Universal inference in R

[This article was first published on Bluecology blog, and kindly contributed to R-bloggers]. (You can report issue about the content on this page here)
Want to share your content on R-bloggers? click here if you have a blog, or here if you don't.

Universal inference in R

When we perform a statistical test we’d like to have confidence what the
Type I error rate is what we say it is (rate of false positive
findings). Often scientists choose a rate (AKA ‘alpha’) of 0.05 for
rejecting the null hypothesis.

We’d like some guarantees that our statistical test will actually have a
type I rate of 5% over many, many repeated trials. For many statistical
tests theory does in fact guarantee a 5% error rate over many many
repeated trials.

The paper Universal
inference

from Wasserman et al. published in PNAS proposes a new test that
guarantees a given Type I error rate for some types of statistical tests
that previously didn’t have an appropriate test.

Here I’ll attempt to code their method in R.

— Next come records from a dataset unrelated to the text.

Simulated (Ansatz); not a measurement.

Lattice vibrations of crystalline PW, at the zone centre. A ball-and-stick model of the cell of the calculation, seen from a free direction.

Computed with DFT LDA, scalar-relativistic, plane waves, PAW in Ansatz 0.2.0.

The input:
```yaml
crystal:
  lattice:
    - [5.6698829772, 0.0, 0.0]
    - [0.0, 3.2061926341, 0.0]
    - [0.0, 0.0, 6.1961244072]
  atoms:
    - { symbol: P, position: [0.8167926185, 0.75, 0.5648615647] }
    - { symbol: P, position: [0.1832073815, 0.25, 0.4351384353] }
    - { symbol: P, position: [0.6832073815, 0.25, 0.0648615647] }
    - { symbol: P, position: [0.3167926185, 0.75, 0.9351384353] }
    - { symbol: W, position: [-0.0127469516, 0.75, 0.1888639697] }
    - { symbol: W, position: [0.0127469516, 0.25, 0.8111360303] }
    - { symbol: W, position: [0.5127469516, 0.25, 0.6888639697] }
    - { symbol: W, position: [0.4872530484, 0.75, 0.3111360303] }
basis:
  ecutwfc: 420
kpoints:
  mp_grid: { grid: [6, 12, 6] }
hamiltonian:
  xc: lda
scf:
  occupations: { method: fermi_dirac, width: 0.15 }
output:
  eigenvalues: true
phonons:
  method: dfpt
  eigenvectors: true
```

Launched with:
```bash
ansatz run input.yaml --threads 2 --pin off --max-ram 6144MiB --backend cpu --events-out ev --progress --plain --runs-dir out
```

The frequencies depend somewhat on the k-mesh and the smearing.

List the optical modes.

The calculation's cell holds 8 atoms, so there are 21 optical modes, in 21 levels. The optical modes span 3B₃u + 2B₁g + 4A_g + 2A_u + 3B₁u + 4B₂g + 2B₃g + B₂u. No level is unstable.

I say ‘attempt’ because I’m not at all sure I interpreted their paper
correctly. So please don’t take this blog as a ‘how to’ for the method.
Instead, treat it as an exploration of type I and type II errors and how
we can check them.

Feel free to email me ([email protected]) if you have
suggestions on this blog.

The method is based on likelihood ratio tests, so at the very least
we’ll get to learn about LRTs in this blog.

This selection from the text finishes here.